When counting canonical kmers, ie kmers in which both the forward and reverse complement of a sequence are treated as identical, how do kmer counting programs decide which kmer to use as the canonical sequence? Do they all work the same way?
To investigate I made a string with GAGTGCGGAATACCACTCTT
which contains all 16 possible 2mers. I then used kmc to figure out how they determine which kmer is used. Only the kmers in the filtered
column below appeared. So, it looks like KMCs' 'canonical' kmers are the ones that first occur alphabetically.
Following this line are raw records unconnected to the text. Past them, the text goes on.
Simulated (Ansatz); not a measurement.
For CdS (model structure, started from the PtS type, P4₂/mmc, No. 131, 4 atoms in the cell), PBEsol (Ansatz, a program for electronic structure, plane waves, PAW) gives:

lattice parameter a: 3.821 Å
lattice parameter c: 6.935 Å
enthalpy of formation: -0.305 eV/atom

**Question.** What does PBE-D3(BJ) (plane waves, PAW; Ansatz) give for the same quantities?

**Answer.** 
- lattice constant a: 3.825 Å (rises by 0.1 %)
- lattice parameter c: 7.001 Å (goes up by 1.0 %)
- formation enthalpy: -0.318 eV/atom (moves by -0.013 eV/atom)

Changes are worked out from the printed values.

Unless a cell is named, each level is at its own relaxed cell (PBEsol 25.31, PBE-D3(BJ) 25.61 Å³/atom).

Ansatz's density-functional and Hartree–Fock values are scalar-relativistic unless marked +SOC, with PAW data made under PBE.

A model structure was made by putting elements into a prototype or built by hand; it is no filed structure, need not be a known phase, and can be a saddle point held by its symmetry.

╔════════════════╦═════╦════════════════════╦══════════╗
║ Possible Kmers ║ RCs ║ RC occurs earlier? ║ filtered ║
╠════════════════╬═════╬════════════════════╬══════════╣
║ TT ║ AA ║ YES ║ TA ║
║ TG ║ CA ║ YES ║ GC ║
║ TC ║ GA ║ YES ║ GA ║
║ TA ║ TA ║ ║ CG ║
║ GT ║ AC ║ YES ║ CC ║
║ GG ║ CC ║ YES ║ CA ║
║ GC ║ GC ║ ║ AT ║
║ GA ║ TC ║ ║ AG ║
║ CT ║ AG ║ YES ║ AC ║
║ CG ║ CG ║ ║ AA ║
║ CC ║ GG ║ ║ ║
║ CA ║ TG ║ ║ ║
║ AT ║ AT ║ ║ ║
║ AG ║ CT ║ ║ ║
║ AC ║ GT ║ ║ ║
║ AA ║ TT ║ ║ ║
╚════════════════╩═════╩════════════════════╩══════════╝
Do all kmer counting programs use the same canonical kmers, and if so do you have documentation explaining this? I wasn't able to find anything in the papers for jellyfish
or kmc
.